FIG. 17 is a diagram illustrating a second embodiment of the pixel shown in FIG. 7;

FIG. 18 is a waveform diagram illustrating a first embodiment of a drive waveform applied to the pixel, as in FIG. 17;

FIG. 19 is a waveform diagram illustrating a second embodiment of a drive waveform applied to the pixel, as in FIG. 17;

FIG. 20 is a circuit diagram illustrating an integrated circuit of a data driver shown in FIG. 7, in detail;

FIG. 21 is a circuit diagram illustrating a digital/analog converter shown in FIG. 20, in detail; and

FIG. 22 is a circuit diagram illustrating a multiplexer according to an embodiment of the invention that selects a data voltage and an inversed voltage to output them in accordance with a polarity control signal of which a logical value is inversed by a horizontal period.

FIGS. 23 to 25 are graphs illustrating experiment results for verifying the effect of the present invention.

DETAILED DESCRIPTION

Reference will now be made in detail to the preferred embodiments of the present invention, examples of which are illustrated in the accompanying drawings.

With reference to FIGS. 7 to 20, embodiments of the present invention will be explained as follows.

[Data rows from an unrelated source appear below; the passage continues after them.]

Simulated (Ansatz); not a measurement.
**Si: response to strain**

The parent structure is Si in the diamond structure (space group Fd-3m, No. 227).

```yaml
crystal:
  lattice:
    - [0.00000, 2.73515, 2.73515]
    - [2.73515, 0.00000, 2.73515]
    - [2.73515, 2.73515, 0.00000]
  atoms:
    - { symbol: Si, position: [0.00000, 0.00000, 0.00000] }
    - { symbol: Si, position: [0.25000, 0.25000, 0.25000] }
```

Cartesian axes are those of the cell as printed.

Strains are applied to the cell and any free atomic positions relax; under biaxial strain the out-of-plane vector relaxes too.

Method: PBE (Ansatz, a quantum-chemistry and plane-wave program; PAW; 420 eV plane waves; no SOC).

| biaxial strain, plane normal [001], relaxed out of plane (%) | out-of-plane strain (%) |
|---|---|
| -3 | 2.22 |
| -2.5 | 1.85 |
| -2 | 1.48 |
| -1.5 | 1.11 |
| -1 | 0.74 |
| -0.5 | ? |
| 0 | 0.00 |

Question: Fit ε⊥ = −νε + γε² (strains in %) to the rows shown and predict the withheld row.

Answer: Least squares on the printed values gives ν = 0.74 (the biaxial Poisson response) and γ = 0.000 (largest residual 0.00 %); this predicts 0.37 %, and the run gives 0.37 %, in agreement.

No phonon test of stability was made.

Referring to FIG. 7, an organic light emitting diode display device according to an embodiment of the present invention includes a display panel 70 where m×n number of pixels 74 are formed; a data driver 72 for supplying data voltages to m number of data lines D1 to Dm; a scan driver 73 for sequentially supplying scan pulses to n number of scan lines S1 to Sn; and a timing controller 71 for controlling the drivers 72, 73.

In the display panel 70, pixels 74 are formed in pixel areas defined by the crossing of the scan lines S1 to Sn, E1 to En of the data lines D1 to Dm. In each pixel 74 of the display panel 70 are supplied high level power supply voltage VDD and low level power supply voltage VSS.

The data driver 72 converts digital video data RGB from the timing controller 71 into analog gamma compensation voltages. And, a first embodiment of the data driver 72 supplies inverted data voltages to the data lines D1 to Dm for a ½ frame period in response to control signals DDC(INV) from the timing controller 71, and then supplies non-inverted data voltages to the data lines D1 to Dm for the remaining ½ frame period. Differently from this, a second embodiment of the data driver 72 supplies the non-inverted data voltages to the data lines D1 to Dm for a ½ frame period in response to control signals DDC(POL) from the timing controller 71, and then supplies the inverted data voltages to the data lines D1 to Dm for the remaining ½ frame period.

Furthermore, a third embodiment of the data driver 72 supplies a non-inverted data voltage to any one pixel 74 of two pixels 74, which are adjacent to each other in a vertical and horizontal directions, and supplies an inverted data voltage to the other pixel 74 in response to a control signal (DDC(POL2)) from the timing controller 71. Herein, the non-inverted data voltage and the inverted data voltage, which are supplied to the adjacent pixels 74, are inversed by a ½ frame period unit.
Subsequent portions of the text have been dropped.